The Wall Street Journal's Walt Mossberg reckons the iPad is more than a giant iPhone or ebook reader, but its success will depend on what people want to use it for. He does say the iPad is "better in my view than the Amazon Kindle", and the onscreen keyboard is "more comfortable and accurate to use than the cramped keyboards and touchpads on many netbooks".

Omar Wasow reckons Apple has "pulled off a remarkable balancing act in that it has designed the iPad in such a way that it can simultaneously appeal to both newbies and nerds" at The Root. David Pogue of the New York Times also highlights the divide in possible users with two reviews, one for gadget fans and one for normal people.

Pogue is less impressed with the ebook function, noting the iPad is heavier than the Kindle, and "you can't read well in direct sunlight". He also describes typing as "a horrible experience".


USA Today's Edward C Baig reckons Apple has "pretty much nailed it" and calls the iPad "a winner". He suggests it "gives portable game machines from Nintendo and Sony a run for their money" and also has a pop at Microsoft. He notes some deficiencies -- Flash, that keyboard -- and that despite having a microphone, the iPad doesn't have a voice-recorder app, which comes as standard on the iPhone.

After a week of testing, Andy Ihnatko of the Chicago Sun-Times is dazzled, left "wondering if any other company is as committed to invention as Apple". He reckons the iPad "is the only true tablet... The hardware we've seen in years past are laptop computers with the keyboard section broken off".

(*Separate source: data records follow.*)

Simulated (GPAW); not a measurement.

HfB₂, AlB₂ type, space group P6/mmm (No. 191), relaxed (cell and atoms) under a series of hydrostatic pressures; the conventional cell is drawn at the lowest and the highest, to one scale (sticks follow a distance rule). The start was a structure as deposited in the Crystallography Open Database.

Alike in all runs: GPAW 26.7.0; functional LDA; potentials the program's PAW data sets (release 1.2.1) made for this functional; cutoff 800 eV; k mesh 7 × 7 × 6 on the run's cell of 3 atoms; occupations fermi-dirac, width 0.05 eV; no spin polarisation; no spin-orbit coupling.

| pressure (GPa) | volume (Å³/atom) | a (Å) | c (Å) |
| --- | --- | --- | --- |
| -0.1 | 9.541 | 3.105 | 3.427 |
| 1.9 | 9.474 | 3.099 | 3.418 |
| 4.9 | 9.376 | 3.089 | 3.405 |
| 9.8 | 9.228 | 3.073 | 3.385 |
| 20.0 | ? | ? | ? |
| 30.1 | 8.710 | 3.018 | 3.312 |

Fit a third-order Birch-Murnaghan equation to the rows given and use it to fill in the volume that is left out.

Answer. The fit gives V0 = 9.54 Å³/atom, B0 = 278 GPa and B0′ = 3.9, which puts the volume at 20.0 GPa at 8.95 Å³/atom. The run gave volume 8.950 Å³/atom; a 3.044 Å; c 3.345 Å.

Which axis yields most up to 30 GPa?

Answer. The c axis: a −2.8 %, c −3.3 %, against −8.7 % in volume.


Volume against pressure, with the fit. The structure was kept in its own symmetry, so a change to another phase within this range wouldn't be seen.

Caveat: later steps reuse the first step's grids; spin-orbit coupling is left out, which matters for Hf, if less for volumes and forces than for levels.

Bob LeVitus of the Houston Chronicle didn't have high hopes for the iPad, judging by how it exceeded his expectations in just about every area. His biggest problem is how to get it back off his wife.

The most in-depth review comes from Tim Gideon at PC Mag, complete with video walkthroughs. He notes the many omissions, but decides that "when my laptop eventually dies, I'll be getting one".

All agree the iPad is excellent for consuming content rather than creating it, whether it's video or writing. Most reviewers single out the iPad's lightning speed, and praise battery life as a pleasant surprise.


Many also commend the app experience, including Xeni Jardin of BoingBoing who believes "the things I never knew it made possible -- to be revealed or not in the coming months -- will determine whether I love it." appadvice.com is currently showing off a walkthrough of the iPad App Store, with a Netflix app generating lots of interest across the pond.

National treasure Stephen Fry also has an iPad in his possession, as evidenced by his breathless unboxing. He met Apple CEO Steve Jobs for Time, and reckons his iPad is like "a gun lobbyist's rifle: the only way you will take it from me is to prise it from my cold, dead hands".

We imagine he'd be tickled by our exclusive revelation that the iPad was conceived as a bit of a laugh. Meanwhile, Wired seems to have a mix-up with its review sample, which is a bit more old-school than you'd expect. Finally, the iPad stars in US comedy Modern Family this week with possibly the crassest product placement it's ever been our misfortune to witness.

There's an iPad heading for CNET Towers any day, so keep it Crave to see if we're as bowled over as the first wave of Yanks. iPad iPad iPad. Isn't it funny how when you say a word too often it just loses all meaning?